That photo, and others, are a couple weeks away from being removed.  The “Wellington Funeral Home” had been the last of the family owned funeral homes in this town; that is, until Larry sold it to a corporation.  And that’s why I was here.  To cover the story for our county newspaper.  An economically depressed region, Larry’s business represented one of the few success stories in our area.  He was well loved by our town, respected by his business peers and his thundering golf swing had become a tall tale at the local courses.

Larry sat behind his dated metal desk and I in front of it, we know each other well enough that I bypassed the bull and got straight to the point, “Why are you selling?”

“I can’t do it any longer.  After 30 years of service, it’s become a business.  And I’m done with it.”

“Let’s start from the beginning,” I interrupted.   “Why does a 20 year old Larry Wellington decide to become a funeral director?”

“Thirty some years ago my mother died.”  Larry told me how his mom – a single mother (his dad was absent all throughout his life) – had been his rock.  “She was everything to me” were his exact words.  Worked two jobs as long as he could remember and sacrificed everything for Larry – her only child.

“When she died suddenly on that warm July evening – God, I can remember that phone call as clear as day — I had absolutely no idea what to do.  Someone suggested that I call what used to be “Thomas Funeral Home” up in Hamilton County.  So I called Dale Thomas and he guided me through the whole process of arranging the funeral, settling Mom’s accounts and he would even check up on me months after the funeral was over.”

“About six months after Mom’s death, I had her life savings in my name and I knew what I wanted to do.  I wanted to be like Dale Thomas.  I wanted to be a funeral director.  And I used Mom’s money to go to the McAllister Institute of Funeral Service.  I soon met my wife, I graduated McAllister and we moved here – Joan’s hometown – and I started a funeral home with the heart of an angel.”

At this point, Larry became reflective, his face relaxed in a pensive stare.  He had been telling me his story like he was reading it out of a book … the facts of his life.  And we had reached the point in his story where the facts began to blend with his current reality.
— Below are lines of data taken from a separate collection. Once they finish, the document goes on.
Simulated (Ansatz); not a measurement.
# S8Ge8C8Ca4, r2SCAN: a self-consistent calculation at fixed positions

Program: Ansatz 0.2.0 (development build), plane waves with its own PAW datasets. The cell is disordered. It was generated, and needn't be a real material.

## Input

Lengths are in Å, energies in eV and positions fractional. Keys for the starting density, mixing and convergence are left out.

“I started this business with angel’s wings.”  He waited, looking at nothing as though he was looking at a vision of himself that only he could see.  “After years of being too generous, I’m tired.”

Slowing moving back to a fact teller, Larry explained how his lower prices both helped the success of the start up funeral home and laid the foundation for its demise.

“No professional service charge for children.

If they didn’t have money, I’d work with them.

If there was no insurance policy, I’d trust them.

Before I knew, I had a target on my back, “If you can’t pay, go to Wellingtons.”

At first, I didn’t mind getting beat out of a funeral.  Over time — with nearly 7 percent of my customers not paying their bills — it started to wear on me.  So, if I didn’t know the family, I’d ask them a litany of questions about payment and money.  I then started asking people to pay all the cash advances up front.  And even with the unpaid bills, I was still making a sustainable living, but my faith in humanity and my ability to tolerate deception was beginning to reach an unsustainable level.

About a year ago I buried a gentleman in his 50s who died in a car accident.  Tragic.  Very tragic.  I didn’t know anyone in the family … they were from this side of Tioga county.  The family – in their distress? – looked me in the eye, told me they had the money for the $10,000 funeral they wanted (real nice Maple casket, the best vault, etc. … they could’ve gone A LOT cheaper) and after the burial I never heard from them again.”

“I lost my wings after that” he said.  “Oh, I had been beat before, but this was the one that broke me.”

Moving back to the reality that is, Larry looked at me intensely and said, “I came to a place where I’d been beat — unpaid — by so many people that I was going to have to charge them up front for their funeral.  And I couldn’t do that.  So I sold it to people who could.”

He continued, “I got in this line of work because I wanted to serve people, but I’ve become too jaded.  Too many people are taking advantage of me.  And I can’t force myself to take advantage of them.”

And with eyes that begged me for an answer, he asked, “What would you do?  What would you have done?”

I didn’t have an answer.  We looked at each other for a couple seconds and right before it started to feel awkward he continued, “_____ Funeral Corporation offered me enough for an early retirement and I took it.”

And the tragedy is this: It’s hard enough to run a business in this world.  It’s nearly impossible to do so when you’re uncompromisingly generous.  And yet, it’s the generous business people that we so desperately need.

Larry will be moving out of his funeral home and a new Funeral Corporation will be moving in.  The funeral home name won’t change, but you won’t find Larry in his office.  Instead, he tells me, you’ll find him on the greens, creating more tall tales on the local golf course with each long drive.